Natalie Griffin de Blois
Natalie Griffin de Blois was a pioneering woman architect of her time, still remembered for her beautiful, handsomely detailed work that possessed a rigor to cherish.
Natalie Griffin de Blois (April 2, 1921 – July 22, 2013) was an American architect. She began her architectural career in 1944 and became a pioneer in the mid and late 20th century, male-dominated profession. She was a partner for many years in the firm of Skidmore, Owings and Merrill. Her notable works include the Pepsi Cola Headquarters, Lever House, and the Union Carbide Building in New York City, the Equitable Building in Chicago, the low-rise portions of the Ford World Headquarters in Dearborn, Michigan, and the Connecticut General Life Insurance Company Headquarters in Bloomfield, Connecticut. Several of de Blois’ buildings are included in the tallest woman-designed buildings in the world.

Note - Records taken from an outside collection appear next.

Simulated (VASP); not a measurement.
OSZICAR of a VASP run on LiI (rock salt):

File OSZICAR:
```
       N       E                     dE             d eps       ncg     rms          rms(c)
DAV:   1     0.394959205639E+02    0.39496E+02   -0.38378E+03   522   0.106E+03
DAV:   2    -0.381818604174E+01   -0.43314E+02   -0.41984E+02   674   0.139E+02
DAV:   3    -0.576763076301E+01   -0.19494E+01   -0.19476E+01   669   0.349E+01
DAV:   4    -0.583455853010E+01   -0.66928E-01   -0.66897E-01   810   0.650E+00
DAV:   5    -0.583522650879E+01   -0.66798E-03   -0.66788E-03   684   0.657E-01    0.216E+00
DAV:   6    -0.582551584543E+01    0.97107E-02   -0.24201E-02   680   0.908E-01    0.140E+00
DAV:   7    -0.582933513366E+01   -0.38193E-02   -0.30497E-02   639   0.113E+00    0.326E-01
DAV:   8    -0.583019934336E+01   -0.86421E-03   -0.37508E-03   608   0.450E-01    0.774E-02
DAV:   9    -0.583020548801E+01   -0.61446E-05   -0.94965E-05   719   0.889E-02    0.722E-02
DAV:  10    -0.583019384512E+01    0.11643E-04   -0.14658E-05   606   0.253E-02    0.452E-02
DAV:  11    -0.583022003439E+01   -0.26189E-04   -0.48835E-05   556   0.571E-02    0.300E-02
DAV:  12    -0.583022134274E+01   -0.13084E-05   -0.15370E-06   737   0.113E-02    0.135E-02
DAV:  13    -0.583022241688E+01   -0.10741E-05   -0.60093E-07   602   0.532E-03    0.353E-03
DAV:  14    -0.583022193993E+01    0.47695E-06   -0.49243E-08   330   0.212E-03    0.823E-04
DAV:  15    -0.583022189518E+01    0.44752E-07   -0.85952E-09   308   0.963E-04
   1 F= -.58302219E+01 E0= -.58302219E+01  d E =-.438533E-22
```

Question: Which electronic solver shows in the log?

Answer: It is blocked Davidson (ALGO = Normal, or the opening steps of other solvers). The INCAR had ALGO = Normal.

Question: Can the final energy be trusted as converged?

She later taught architecture at the University of Texas in the 1980s and 1990s. De Blois was born in Paterson, New Jersey, into a family of three generations of engineers. She was interested in architecture from an early age, saying in 2004, “I was selected to be the one that would go into art. I told my father that I wanted to be an architect from the age of ten or twelve.” She attended the Western College for Women in Oxford, Ohio, and received an architecture degree from Columbia University in 1944. While at Columbia, she worked at Babcock & Wilcox during the summer and for Frederick John Kiesler. De Blois began her career at a New York firm, Ketchum, Gina, and Sharpe, but was fired after “rebuff[ing the affections” of one of the firm’s male architects, who asked for her to be fired. She then joined the architectural firm Skidmore, Owings and Merrill (SOM).
While working at SOM, De Blois became known as a “pioneer” as a female architect in the “male-dominated world of architecture.” She designed a number of major business buildings on Park Avenue in New York City, including the Pepsi building and the Union Carbide Building (now known as the Chase Building). She worked with Gordon Bunshaft on the Pepsi building, which was completed in 1960 and was “praised by critics for its gem-like, seemingly levitating exterior walls of gray-green glass and aluminum.” She transferred to the Chicago headquarters of SOM in 1962, continuing to work on skyscrapers in Chicago until 1974.
While there, she founded the Chicago Women in Architecture. Richard Tomlinson, the managing partner of SOM’s Chicago office, believes it’s the “best thing that ever happened to us”, and De Blois was eventually promoted to associate partner in 1964. Her works in Chicago include the Equitable Building. De Blois joined Neuhaus & Taylor (now known as 3-D International) in Houston in 1974. In 1980, she began teaching at the University of Texas School of Architecture, and was a faculty member until 1993. She died at age 92 in Chicago, and had her ashes scattered on Lake Michigan.
In 2014, De Blois was recognized for her work designing the Pepsi Cola World Headquarters and Union Carbide Building, winning sites of Built by Women New York City, a competition launched by the Beverly Willis Architecture Foundation during the fall of 2014 to identify outstanding and diverse sites and spaces designed, engineered and built by women.
The Natalie de Blois Scholarship was established in her honor to support female architecture students on an annual basis. When asked what her most significant contribution to the field of architecture was she answered, “Well I think probably, it’s in being an architect who actually worked on buildings, and as a mentor for other women. I think that’s the biggest contribution I’ve made.”